NORTH HAVEN, Conn. - Smoke gets in your eyes...and in your throat and lungs, according to opponents of the shed-like structure known as an outdoor wood furnace. They are already banned in 14 Connecticut towns, but opponents are seeking a statewide ban.

A research organization, called Environment and Human Health, Inc., recently put out a report detailing what it sees as the health impacts, including respiratory problems and exposure to carcinogens. Nancy Alderman is the group's president.

"It is important that local towns do this, in order to protect not only the health of their citizens, but also property values. People who are impacted by these cannot sell their homes."

She says the state ban, proposed by state Sen. Ed Meyer (D-Guilford), would exempt farmers. Opponents of the ban say the problem can be handled with tighter regulations and more careful siting. Alderman counters that current regulations about setbacks from neighbors' property and the height of smokestacks are irrelevant, because the smoke comes out fairly cool and does not dissipate, but stays in a plume for about a half-mile.

"First of all, it doesn't matter how high the stack is, because the plume falls. And, because it goes for half a mile, a 200-foot setback just does not protect neighbors or neighborhoods."
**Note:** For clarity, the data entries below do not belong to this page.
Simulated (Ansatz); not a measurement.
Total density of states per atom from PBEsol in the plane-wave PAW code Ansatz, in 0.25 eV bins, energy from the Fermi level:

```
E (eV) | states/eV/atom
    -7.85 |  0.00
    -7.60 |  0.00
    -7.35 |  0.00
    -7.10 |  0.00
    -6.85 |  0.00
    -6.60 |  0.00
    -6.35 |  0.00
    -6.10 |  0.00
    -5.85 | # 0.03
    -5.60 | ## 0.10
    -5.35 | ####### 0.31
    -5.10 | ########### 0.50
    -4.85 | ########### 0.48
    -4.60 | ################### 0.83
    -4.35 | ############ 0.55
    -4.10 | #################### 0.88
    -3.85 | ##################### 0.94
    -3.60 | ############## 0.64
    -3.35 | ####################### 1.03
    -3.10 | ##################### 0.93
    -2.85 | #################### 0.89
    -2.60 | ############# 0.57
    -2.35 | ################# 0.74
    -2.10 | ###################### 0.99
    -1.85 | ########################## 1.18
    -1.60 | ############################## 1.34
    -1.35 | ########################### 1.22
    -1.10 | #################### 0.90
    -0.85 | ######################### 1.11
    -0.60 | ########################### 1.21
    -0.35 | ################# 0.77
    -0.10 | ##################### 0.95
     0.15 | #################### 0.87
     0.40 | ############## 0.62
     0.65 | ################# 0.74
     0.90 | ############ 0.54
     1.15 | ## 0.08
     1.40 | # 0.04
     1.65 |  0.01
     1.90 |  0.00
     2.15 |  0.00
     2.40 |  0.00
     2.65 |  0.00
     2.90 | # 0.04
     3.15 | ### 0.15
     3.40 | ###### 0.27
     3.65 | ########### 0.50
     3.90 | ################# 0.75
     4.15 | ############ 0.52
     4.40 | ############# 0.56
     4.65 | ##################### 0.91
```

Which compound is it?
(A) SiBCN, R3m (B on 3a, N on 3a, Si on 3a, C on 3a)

Hamden resident Michael Bergman has used such a furnace for years, and says he has had no complaints from neighbors. To Bergman, it is a reasonable alternative to heating with fossil fuels, and he notes that the technology is constantly evolving.

"To place a ban on something which is changing at a time when alternative energy is a big deal is foolhardy, and unfair."

Alderman says her group took up the issue only after receiving desperate pleas from homeowners around the state who have been affected by smoke from the outdoor furnaces. The report is online at www.ehhi.org/reports/woodsmoke.